New Jersey Division of Investment, which manages investments for the $71.2 billion New Jersey Pension Fund, Trenton, committed up to $450 million to two managers.
The division committed up to $300 million to BCA CAP I, managed by Blueprint Capital Advisors.
Blueprint Capital will “make investments in portfolios managed by hedge fund managers with the goal of providing differentiated exposures with a discount fee structure,” said a document presented Wednesday to the State Investment Council. Blueprint Capital “will consider strategies across the spectrum of liquid hedge funds and opportunistic investments.”
The pension fund also committed up to $150 million to a separate account with Crayhill Capital Management — up to $100 million to Crayhill Principal Strategies Fund “or in a parallel vehicle,” and up to $50 million “would be reserved for other investment identified by Crayhill,” a division document stated.
“Crayhill will target private structured credit investments secured by real and financial assets,” said the document regarding the division’s first-time investment with Crayhill.
The division also reported the results of a study examining performance and fees for the past six fiscal years through June 30, 2016.
The division found the annualized net return of alternative investments (9.19%) during this period exceeded annualized returns of the pension fund as a whole (8.45%), pension fund assets excluding alternatives (7.95%) and a 70% stock/30% bond portfolio (7.76%).
The analysis said alternatives had lower volatility and a higher Sharpe ratio during this six-year period than each of the other categories.
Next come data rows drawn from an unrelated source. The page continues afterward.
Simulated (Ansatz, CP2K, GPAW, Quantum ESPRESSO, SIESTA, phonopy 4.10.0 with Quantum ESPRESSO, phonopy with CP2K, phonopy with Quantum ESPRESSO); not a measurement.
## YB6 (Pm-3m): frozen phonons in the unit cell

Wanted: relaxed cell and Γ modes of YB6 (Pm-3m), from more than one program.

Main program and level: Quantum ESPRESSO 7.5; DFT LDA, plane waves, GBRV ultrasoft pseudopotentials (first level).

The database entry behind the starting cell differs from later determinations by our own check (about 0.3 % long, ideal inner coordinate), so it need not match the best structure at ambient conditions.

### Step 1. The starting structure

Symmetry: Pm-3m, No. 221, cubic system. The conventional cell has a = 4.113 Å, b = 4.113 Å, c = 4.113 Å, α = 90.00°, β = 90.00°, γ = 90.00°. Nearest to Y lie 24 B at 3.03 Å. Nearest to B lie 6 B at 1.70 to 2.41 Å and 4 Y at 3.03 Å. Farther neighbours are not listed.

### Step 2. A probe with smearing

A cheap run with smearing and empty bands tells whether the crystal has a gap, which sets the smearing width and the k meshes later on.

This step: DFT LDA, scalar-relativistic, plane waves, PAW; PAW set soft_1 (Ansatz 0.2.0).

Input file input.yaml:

Alternative investments include hedge funds, private equity, real estate funds, real asset funds, opportunistic funds and global diversified credit funds. They accounted for 34% of plan assets for the fiscal year ended June 30, 2016, vs. 17% for the fiscal year ended June 30, 2011.
The division said total fees and expenses were $659.1 million for the fiscal year ended June 30. Of that total, $242 million was for alternatives managers’ performance fees. In addition, about $377.4 million was paid to them for management fees and expenses.
Internal management, division expenses and other expenses accounted for $39.7 million.
For the fiscal year ended June 30, 2015, total fees and expenses were $744 million — $328.4 in performance fees, $373 million in alternatives management fees and expenses, and $42.6 million in division and internal management expenses.
The division reported that the New Jersey Pension Fund’s return on investment for the first six months of the current fiscal year through Dec. 31 was 4.84% vs. a custom benchmark of 5.01%. For the calendar year, the return was 7.09% vs. a benchmark of 8.17%.
For the three years ended Dec. 31, the annualized return was 4.91% vs. a benchmark of 4.81%, and for five years, 8.41% vs. a benchmark of 7.86%.
For calendar year 2016 performance, the best asset classes were public high-yield bonds (15.43%), global diversified credit (12.45%) and emerging markets equities (11.63%). The worst-performing asset classes were real estate debt (-2.67%), U.S. Treasuries (-1.26%), absolute-return hedge funds (0.06%) and equity-oriented hedge funds (0.19%)
The division also reported that it is working with Aon Hewitt Investment Consulting to complete an initial comprehensive asset-liability study by January 2018 for review by the investment council. The division plans to conduct such studies every three years.